Int [ (2x - 3)*e^x dx]

use integration by parts.

Int[ u dv ] = u*v - Int [ v du]

2x - 3 = u , du = 2*dx

dv = e^x dx, v = e^x

Int [ (2x - 3)*e^x dx]

=> (2x - 3)*e^x - Int [ 2*e^x dx]

=> (2x - 3)*e^x - 2*e^x + C

=> (2x - 5)*e^x + C

Between the limits x = -a and x = 0

(2*0 - 5)*e^0 + C - (2*(-a) - 5)*e^(-a) - C

=> -5 - (2*(-a) - 5)*e^(-a)

=> -5 - (2/a*e^a) + 5/e^a

For a--> inf , 1/e^a --> 0

-5 - (2/a*e^a) + 5/e^a

=> - 5 - 0 + 0

=> -5

**The required limit of I(a) is -5**

To evaluate the limit, we'll have to determine the definite integral first.

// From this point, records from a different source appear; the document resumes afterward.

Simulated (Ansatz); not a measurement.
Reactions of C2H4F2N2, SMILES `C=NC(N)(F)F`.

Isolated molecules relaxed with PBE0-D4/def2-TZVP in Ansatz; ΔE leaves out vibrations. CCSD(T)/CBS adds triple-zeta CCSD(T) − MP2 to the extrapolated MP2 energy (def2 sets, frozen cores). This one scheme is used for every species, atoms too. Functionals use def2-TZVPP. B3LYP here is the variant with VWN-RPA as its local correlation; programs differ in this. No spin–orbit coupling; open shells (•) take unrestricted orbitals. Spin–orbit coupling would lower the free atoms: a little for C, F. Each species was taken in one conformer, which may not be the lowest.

We'll use Leibniz-Newton formula for finding the integral:

Int (2x-3)*e^x dx = F(0)-F(-a)

We'll integrate by parts.

Int udv = uv - Int vdu

Let u = 2x-3 => du=2dx

Let dv = e^x dx => v = e^x

Int (2x-3)*e^x dx = (2x-3)*e^x - 2Int e^xdx

Int (2x-3)*e^x dx = (2x-3)*e^x - 2 e^x

Int (2x-3)*e^x dx = (e^x)*(2x - 3 - 2)

Int (2x-3)*e^x dx = (e^x)*(2x - 5)

F(0) = (e^0)*(2*0 - 5) = -5

F(-a) = (e^-a)*(-2a - 5)

F(0)-F(-a) = -5 - (e^-a)*(-2a - 5)

I(a) = F(0)-F(-a) = (e^-a)*(2a + 5) - 5

Now, we'll evaluate the requested limit, if a approaches to infinite:

lim I(a) = lim [(e^-a)*(2a + 5) - 5]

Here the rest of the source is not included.